FoxNews.com, citing an FBI source, said prosecutors were seeking to charge Mateen’s wife, Salman, as an accessory to 49 counts of murder and 53 counts of attempted murder and failure to notify law enforcement about the pending attack and lying to federal agents.

NBC News said Salman told federal agents she tried to talk her husband out of carrying out the attack. But she also told the FBI she once drove him to the Pulse nightclub because he wanted to scope it out, the network said.

A former wife of Mateen, who was a security guard, has said he was mentally unstable and beat her. The ex-spouse, Sitora Yusufiy, said she fled their home after four months of marriage.

Obama denounced Donald Trump for his proposed ban on Muslims entering the United States, joining fellow Democrat Hillary Clinton in portraying the Republican presidential candidate as unfit for the White House.

Trump had criticized Obama for not using the term “radical Islamic terrorism” to describe violent Islamist militants.

“What exactly would using this label accomplish, what exactly would it change?” Obama replied. “Someone seriously thinks we don’t know who we’re fighting? … There’s no magic to the phrase ‘radical Islam.’ It’s a political talking point. It is not a strategy.”

Obama, criticized what he called “yapping” and “loose talk” from Republicans over the fight against terrorism.

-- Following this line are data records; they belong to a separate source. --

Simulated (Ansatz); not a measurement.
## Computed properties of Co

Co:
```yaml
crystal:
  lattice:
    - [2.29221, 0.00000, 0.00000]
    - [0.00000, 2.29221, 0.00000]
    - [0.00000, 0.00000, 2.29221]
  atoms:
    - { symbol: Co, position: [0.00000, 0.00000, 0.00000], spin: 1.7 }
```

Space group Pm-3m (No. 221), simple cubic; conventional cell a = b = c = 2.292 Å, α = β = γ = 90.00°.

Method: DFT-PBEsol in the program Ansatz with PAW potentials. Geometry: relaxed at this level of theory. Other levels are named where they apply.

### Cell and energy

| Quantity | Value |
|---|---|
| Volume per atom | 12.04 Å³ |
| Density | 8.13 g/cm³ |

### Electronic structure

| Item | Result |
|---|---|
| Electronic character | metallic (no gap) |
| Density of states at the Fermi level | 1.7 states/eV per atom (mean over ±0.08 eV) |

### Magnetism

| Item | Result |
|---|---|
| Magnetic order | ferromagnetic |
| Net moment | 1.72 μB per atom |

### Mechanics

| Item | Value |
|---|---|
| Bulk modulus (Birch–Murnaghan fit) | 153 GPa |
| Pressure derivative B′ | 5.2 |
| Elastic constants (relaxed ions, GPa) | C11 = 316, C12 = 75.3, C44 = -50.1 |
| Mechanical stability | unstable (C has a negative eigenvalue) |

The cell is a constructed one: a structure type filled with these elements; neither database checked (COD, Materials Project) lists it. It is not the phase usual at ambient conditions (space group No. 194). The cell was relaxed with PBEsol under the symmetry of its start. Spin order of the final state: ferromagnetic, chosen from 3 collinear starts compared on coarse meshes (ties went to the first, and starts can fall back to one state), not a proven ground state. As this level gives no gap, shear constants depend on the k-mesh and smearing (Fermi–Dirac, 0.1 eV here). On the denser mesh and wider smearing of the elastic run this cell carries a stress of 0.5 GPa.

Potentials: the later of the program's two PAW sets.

Mateen made 911 calls from the club in which he pledged loyalty to the leader of Islamic State, Abu Bakr al-Baghdadi, whose organization controls parts of Iraq and Syria.

He also claimed solidarity with the ethnic Chechen brothers who carried out the 2013 Boston Marathon bombing and with a Palestinian-American who became a suicide bomber in Syria for al Qaeda offshoot the Nusra Front, authorities said.